Hi Konstantin,
Please see my comments inline
Thanks.
Trevor
At 2023-09-20 16:04:41, "Konstantin Ananyev" <konstantin.v.anan...@yandex.ru>
wrote:
>
>Hi Trevor,
>
>
>>
>> At 2023-09-18 02:04:19, "Konstantin Ananyev"
>> <konstantin.v.anan...@yandex.ru> wrote:
>>>03/09/2023 05:01, Trevor Tao пишет:
>>>> Now the port Rx mq_mode had been set to RTE_ETH_MQ_RX_RSS, and offload
>>>> mode set to RTE_ETH_RX_OFFLOAD_CHECKSUM by default, but some hardware
>>>> and/or virtual interface does not support the RSS and offload mode
>>>> presupposed, e.g., some virtio interfaces in the cloud don't support
>>>> RSS and may only partly support RTE_ETH_RX_OFFLOAD_UDP_CKSUM/
>>>> RTE_ETH_RX_OFFLOAD_TCP_CKSUM,
>>>> but not RTE_ETH_RX_OFFLOAD_IPV4_CKSUM, and the error msg here:
>>>>
>>>> virtio_dev_configure(): RSS support requested but not supported by
>>>> the device
>>>> Port0 dev_configure = -95
>>>>
>>>> and:
>>>> Ethdev port_id=0 requested Rx offloads 0xe does not match Rx offloads
>>>> capabilities 0x201d in rte_eth_dev_configure()
>>>>
>>>> So to enable the l3fwd running in that environment, the Rx mode requirement
>>>> can be relaxed to reflect the hardware feature reality here, and the l3fwd
>>>> can run smoothly then.
>>>> A warning msg would be provided to user in case it happens here.
>>>>
>>>> On the other side, enabling the software cksum check in case the
>>>> hw support missing.
>>>>
>>>> Fixes: af75078fece3 ("first public release")
>>>> Cc: sta...@dpdk.org
>>>
>>>I don't think there was abug here.
>>>We are talking about changing current requirements for the app.

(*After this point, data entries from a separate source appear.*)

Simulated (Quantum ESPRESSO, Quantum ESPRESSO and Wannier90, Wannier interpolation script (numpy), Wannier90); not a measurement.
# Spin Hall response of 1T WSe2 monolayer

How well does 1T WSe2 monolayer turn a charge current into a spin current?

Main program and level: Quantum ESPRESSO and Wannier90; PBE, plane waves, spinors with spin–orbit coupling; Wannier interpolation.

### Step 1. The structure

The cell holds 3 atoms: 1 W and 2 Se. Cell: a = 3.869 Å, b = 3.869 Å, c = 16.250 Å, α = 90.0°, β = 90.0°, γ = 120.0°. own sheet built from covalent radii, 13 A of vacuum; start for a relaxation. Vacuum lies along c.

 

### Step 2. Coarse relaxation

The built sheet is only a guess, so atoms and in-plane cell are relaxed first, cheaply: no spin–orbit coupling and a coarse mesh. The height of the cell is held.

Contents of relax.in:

>>>So not sure it is a real fix and that such change can be
>>
>>>propagated to stable releases.
>> Trevor: I think it's not a bug fix but a feature enhancement, it would
>> enable l3fwd to work smoothly on the HW/virtual interfaces which don't
>> support RSS and/or cksum offloading.
>
>
>Yes. it seems like sort of an enhancement.
>While 'Fixes: ...' are for bugs only.
>AFAIK, only bug-fixes are take for backporting by stable releases.
>That's why there seems no point to add CC: sta...@dpdk.org
>
>Another generic things:
>- l3fwd doc and release notes probably need to be updated
Trevor>>I think it's ok to update the l3fwd doc and release notes, but I would
like to know which part of the doc/notes is approriate to add the enhancement
declaration.
>- as you areintroducing 2 distinct features: no-rss and no-ipv4-cksum
> it is probably better to split it into 2 different patches (in the
>same series).
Trevor>>I think it's ok to split it into 2 patches here in the same series, if
you would like to.
Thanks.
>
>>
>>
>>>
>>>>
>>>> Signed-off-by: Trevor Tao <taozj...@163.com>
>>>> ---
>>>> examples/l3fwd/l3fwd.h | 12 +++++++++++-
>>>> examples/l3fwd/main.c | 21 +++++++++++++++++++--
>>>> 2 files changed, 30 insertions(+), 3 deletions(-)
>>>>
>>>> diff --git a/examples/l3fwd/l3fwd.h b/examples/l3fwd/l3fwd.h
>>>> index b55855c932..cc10643c4b 100644
>>>> --- a/examples/l3fwd/l3fwd.h
>>>> +++ b/examples/l3fwd/l3fwd.h
>>>> @@ -115,6 +115,8 @@ extern struct acl_algorithms acl_alg[];
>>>>
>>>> extern uint32_t max_pkt_len;
>>>>
>>>> +extern struct rte_eth_conf port_conf;
>>>> +
>>>> /* Send burst of packets on an output interface */
>>>> static inline int
>>>> send_burst(struct lcore_conf *qconf, uint16_t n, uint16_t port)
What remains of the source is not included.